The Land Time Forgot: Modern Pterodactyls and Dinosaurs

Snapping Turtle (Chelydra serpentina)  — Click to Enlarge

Welcome to pre-history.  Welcome to a time before time when giant reptiles ruled the earth and fury little mammals shivered in the reeds.  Whenever snapping turtles rise from winter brumation, time quakes and it seems to Turtle Journal as though dinosaurs rule once again.  I defy you to examine the tail of this splendid specimen without envisioning an ancient dinosaur.

The Land Time Forgot (in Marion, MA)

Today Turtle Journal ventured to the Land Time Forgot in Marion, Massachusetts.  Even in full sunlight, this area conveys a sense of  claustrophobic forboding as dense canopy melds with thick underbrush.  The opaque murkiness of the water adds to the allusion of a place frozen in a forgotten time.

Modern Day Pterodactyl:  Great Blue Heron

Reinforcing the mood of a lost time, modern day pterodactyls (great blue herons) glide through the air while serenading the wetlands with raucous “frahnks” that echo through tree tops and ripple across the pond like the imagined calls of extinct dinosaurs.  The rich odor of fetid swamp, accented with blizzards of gnats, nails the scene as straight out of a classic 1950s horror script.

Giant Snapping Turtle Claws through the Murk

As we slipped expectantly down the path, the moment got trapped in paralyzing stillness, the same sense that besets films whenever something really dreadful is about to occur.  And on cue, out of the murky blackness, a behomoth clawed the water to reach the brambled bank underneath our feet. 

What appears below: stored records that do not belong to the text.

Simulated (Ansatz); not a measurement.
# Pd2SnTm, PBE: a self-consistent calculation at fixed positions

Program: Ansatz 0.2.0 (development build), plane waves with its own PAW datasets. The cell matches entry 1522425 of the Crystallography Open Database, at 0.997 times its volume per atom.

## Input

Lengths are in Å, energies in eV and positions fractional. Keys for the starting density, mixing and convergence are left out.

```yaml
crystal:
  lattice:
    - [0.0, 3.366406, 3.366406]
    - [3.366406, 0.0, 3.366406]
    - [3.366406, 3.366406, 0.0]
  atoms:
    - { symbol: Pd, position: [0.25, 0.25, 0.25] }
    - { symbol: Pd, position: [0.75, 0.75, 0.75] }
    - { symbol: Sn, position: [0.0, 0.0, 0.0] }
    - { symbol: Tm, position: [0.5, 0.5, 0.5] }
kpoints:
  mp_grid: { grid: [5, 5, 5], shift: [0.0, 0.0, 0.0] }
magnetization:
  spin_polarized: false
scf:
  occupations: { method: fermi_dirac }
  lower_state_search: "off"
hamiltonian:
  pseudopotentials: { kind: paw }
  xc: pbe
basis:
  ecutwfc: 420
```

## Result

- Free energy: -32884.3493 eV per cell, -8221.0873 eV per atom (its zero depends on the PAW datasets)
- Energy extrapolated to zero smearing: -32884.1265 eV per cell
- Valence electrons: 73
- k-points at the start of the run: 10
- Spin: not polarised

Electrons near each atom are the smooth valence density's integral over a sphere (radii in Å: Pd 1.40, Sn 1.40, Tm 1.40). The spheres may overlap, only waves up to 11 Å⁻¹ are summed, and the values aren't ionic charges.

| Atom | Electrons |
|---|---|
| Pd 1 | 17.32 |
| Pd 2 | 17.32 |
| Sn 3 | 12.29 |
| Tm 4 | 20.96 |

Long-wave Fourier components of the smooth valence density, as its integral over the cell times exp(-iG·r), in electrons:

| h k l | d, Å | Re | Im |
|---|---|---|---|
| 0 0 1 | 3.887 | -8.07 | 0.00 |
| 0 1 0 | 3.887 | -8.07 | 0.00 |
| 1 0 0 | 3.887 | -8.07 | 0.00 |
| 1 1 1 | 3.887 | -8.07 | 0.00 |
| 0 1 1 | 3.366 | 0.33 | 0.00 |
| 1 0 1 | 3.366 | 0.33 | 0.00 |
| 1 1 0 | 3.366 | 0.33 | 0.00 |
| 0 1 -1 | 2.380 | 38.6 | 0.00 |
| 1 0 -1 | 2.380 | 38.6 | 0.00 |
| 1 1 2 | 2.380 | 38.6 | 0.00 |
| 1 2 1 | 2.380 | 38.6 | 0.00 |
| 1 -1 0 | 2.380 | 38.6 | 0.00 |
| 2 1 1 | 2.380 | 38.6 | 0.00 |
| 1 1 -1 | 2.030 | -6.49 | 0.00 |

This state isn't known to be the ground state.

Snapping Turtle in Marion, MA

We stopped … walking and breathing … as this large snapping turtle wedged himself under the bank, waited a few minutes and then pushed off toward the depths, disappearing into total blackness within just a few feet of the bank.  Turtle Journal loves snapping turtles; they are a direct linkage to a world we only know through fossils and imagination.  Turtle Journal respects snapping turtles; they are truly awesome, especially when they appear and disappear as if by cinema magic.